Supporters of the government at the time rejected these claims, pointing to the unprecedented nature of the crisis. However, for many residents, the period reinforced a sense of drift — that decision-making was reactive rather than anticipatory during one of the city’s most challenging phases.
After the 2022 change in government, with Eknath Shinde as Chief Minister and Devendra Fadnavis as Deputy Chief Minister, Mahayuti leaders claim stalled projects were rapidly reactivated. The opening of Atal Setu became a central symbol of this narrative, frequently cited as proof of administrative urgency.
Other developments followed. Sections of the coastal road opened, significantly reducing travel time between South Mumbai and the western suburbs. Metro lines began operations, slowly reshaping daily commute patterns. Even projects once criticised — such as the Mumbai–Ahmedabad bullet train — have regained momentum.
For Mahayuti supporters, these changes reinforce the idea that Mumbai progresses fastest under stable, single-direction leadership.
The Mahayuti’s return to power in the 2024 Assembly elections has strengthened its pitch for continuity. But control of the Brihanmumbai Municipal Corporation remains the bigger prize. Civic governance directly affects roads, drainage, transport integration and daily urban services — areas where delays are felt immediately.
Opposition parties seeking a comeback warn against what they describe as unchecked, speed-first development. Mahayuti leaders counter this by arguing that Mumbai cannot afford further pauses driven by political ego or internal bargaining.
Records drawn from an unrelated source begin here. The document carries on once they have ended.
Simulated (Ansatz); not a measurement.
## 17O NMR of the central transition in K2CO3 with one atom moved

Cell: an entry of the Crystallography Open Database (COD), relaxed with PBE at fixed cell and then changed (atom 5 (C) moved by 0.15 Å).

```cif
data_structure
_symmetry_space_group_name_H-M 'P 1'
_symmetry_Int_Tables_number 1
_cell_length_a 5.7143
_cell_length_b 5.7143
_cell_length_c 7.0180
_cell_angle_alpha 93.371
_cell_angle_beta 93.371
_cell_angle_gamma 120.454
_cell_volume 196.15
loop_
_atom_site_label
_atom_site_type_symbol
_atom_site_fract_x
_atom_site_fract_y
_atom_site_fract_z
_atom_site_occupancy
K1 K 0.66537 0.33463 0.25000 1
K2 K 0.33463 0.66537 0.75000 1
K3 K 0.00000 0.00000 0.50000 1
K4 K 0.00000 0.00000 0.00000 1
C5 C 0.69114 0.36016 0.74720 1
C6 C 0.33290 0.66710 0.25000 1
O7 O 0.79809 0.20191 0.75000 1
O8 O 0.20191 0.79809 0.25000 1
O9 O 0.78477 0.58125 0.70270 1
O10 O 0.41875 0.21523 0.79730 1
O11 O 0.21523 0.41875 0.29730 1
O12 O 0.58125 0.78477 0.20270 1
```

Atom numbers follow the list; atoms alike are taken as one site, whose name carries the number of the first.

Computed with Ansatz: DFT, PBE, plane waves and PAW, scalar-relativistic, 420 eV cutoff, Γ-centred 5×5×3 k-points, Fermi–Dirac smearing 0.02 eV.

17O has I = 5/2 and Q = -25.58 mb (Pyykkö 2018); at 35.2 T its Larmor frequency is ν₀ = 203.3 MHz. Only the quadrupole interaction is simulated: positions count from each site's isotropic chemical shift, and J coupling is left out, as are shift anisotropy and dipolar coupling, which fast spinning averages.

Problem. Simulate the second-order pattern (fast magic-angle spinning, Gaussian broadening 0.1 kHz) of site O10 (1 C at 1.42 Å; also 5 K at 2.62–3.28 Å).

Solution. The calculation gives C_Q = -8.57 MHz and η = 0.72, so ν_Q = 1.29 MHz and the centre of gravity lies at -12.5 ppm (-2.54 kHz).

As campaigning intensifies, the choice presented to voters is increasingly framed in stark terms: uninterrupted execution versus negotiated governance; momentum versus moderation.
For a city already stretched by population pressure and infrastructure demand, the underlying question is no longer ideological. It is practical. Can Mumbai afford another phase of uncertainty, or does it need a governance model that prioritises speed, scale and continuity above all else?